Disclosure – Non-Independent Marketing Communication

This is a non-independent marketing communication commissioned by BBGI Global Infrastructure. The report has not been prepared in accordance with legal requirements designed to promote the independence of investment research and is not subject to any prohibition on the dealing ahead of the dissemination of investment research.

  • BBGI Global Infrastructure (BBGI) has released its interim results for the six months ended 30/06/2024. The net asset value (NAV) total return for the period was 2.4%. This return consisted of a dividend of 3.965p per share paid in April and was partially offset by a modest 0.3% decrease in NAV per share to 147.4p per share, which was largely due to the impact of net negative movements in the currency markets.
  • Long-term returns remain strong. The annualised NAV total return per share since IPO has been 8.5%.
  • A dividend of 4.2p per share was declared for the first half of 2024, which will be paid in October 2024. BBGI reaffirmed its 6% dividend growth target for 2024 and 2% dividend growth target for 2025.
  • The dividend remains secure, both in the short and medium term. The cash dividend cover for H1 2024 was 1.47x and the FY 2024 cover is expected to be in the range of 1.3x to 1.4x. Based on current estimates, the portfolio could continue to generate a progressive dividend for the next 15 years, even if there are no further acquisitions.
  • The group’s globally diversified portfolio of concession and non-concession assets have a weighted average remaining life of 22.8 years, providing long-term sustainability to the cash flows.
  • BBGI remains in strong financial and operational positions. There were no material lock-ups or default events during the period and net cash generated by the portfolio companies were ahead of projections. There is no structural gearing at the group level, no cash drawings on the revolving credit facility, and BBGI has net cash of £20.6 million.
  • This gives it the chance to consider opportunities to enhance long-term shareholder value. A number of potential investment across various sectors and regions were considered in the period, but none were made as they did not meet BBGI’s requirements.
  • Duncan Ball, CEO of BBGI, said: “Stabilising, and potentially reducing interest rates, combined with an ever-increasing demand for infrastructure investments, presents a long-term growth opportunity for BBGI. As governments worldwide navigate the challenges associated with the high levels of public debt and the growing need for new infrastructure projects and repairing and maintaining aging infrastructure, specialist investors like BBGI are well positioned to play a critical role. We will continue to maintain a disciplined and prudent approach to capital allocation and prioritise the most optimal use of cash based on maximum value accretion for all our stakeholders.”

Kepler View

BBGI Global Infrastructure (BBGI) has reported robust performance, both operationally and financially. Net cash generation in the period was strong and, after successfully fully repaying its revolving credit facility by 2023, there is no debt at the trust level.

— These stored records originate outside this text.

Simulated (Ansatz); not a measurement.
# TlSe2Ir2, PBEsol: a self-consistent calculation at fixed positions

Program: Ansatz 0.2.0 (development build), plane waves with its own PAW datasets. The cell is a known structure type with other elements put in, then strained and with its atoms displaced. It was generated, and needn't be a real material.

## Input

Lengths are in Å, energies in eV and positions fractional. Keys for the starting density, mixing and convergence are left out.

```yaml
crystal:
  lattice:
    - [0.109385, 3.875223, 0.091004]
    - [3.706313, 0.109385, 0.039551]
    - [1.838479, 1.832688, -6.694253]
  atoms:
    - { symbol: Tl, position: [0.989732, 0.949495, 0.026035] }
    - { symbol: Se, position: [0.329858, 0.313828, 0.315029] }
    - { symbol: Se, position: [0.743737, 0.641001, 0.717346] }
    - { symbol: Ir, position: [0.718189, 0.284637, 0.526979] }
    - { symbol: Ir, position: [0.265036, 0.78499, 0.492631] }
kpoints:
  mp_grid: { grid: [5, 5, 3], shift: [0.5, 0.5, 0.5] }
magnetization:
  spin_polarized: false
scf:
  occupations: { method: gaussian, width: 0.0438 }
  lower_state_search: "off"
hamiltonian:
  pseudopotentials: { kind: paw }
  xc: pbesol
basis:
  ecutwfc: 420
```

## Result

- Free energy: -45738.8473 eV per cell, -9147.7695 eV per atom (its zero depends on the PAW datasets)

The globally diversified portfolio of 56 high-quality, 100% availability-style infrastructure assets sits at the low-risk end of the sector. We think that this, along with its conservative financial management have been major contributors to the consistent and resilient performance that it has delivered since IPO.

BBGI’s steady, growing dividend record since it was launched in 2011 continues. The dividend growth shown in the full-year 2023 and full-year 2024 is testament to BBGI’s stable, predictable cash flows with high-quality, contracted inflation linkage of 0.5%, the benefit of which BBGI was able to pass on to shareholders. The dividend yield remains attractive, at about 6.3% for the full-year 2024 and a forecast 6.4% for the full year 2025.

The results continue to show the benefit of being the only internally managed trust in the sector, with 100% of the board and 87% of BBGI employees owning shares, so the whole team is focused only on income growth and NAV growth, rather than growth in assets.

BBGI’s weighted average discount rate is 7.3%. In simple terms, deducting the OCF leaves shareholders with a prospective NAV IRR of 6.4%. However, if you include the current share price discount to NAV narrowing to zero, this translates to a prospective share price IRR of 7.6%. Prior to the increasing interest rate environment, BBGI’s share price traded at a premium to NAV.

The trust’s discount is one of the lowest in its peer group, but remains relatively wide at 9.7% compared to its five-year average premium of 12.8%. In our view, with bond yields having potentially plateaued, this could be an interesting moment to consider BBGI’s attractive prospective real returns.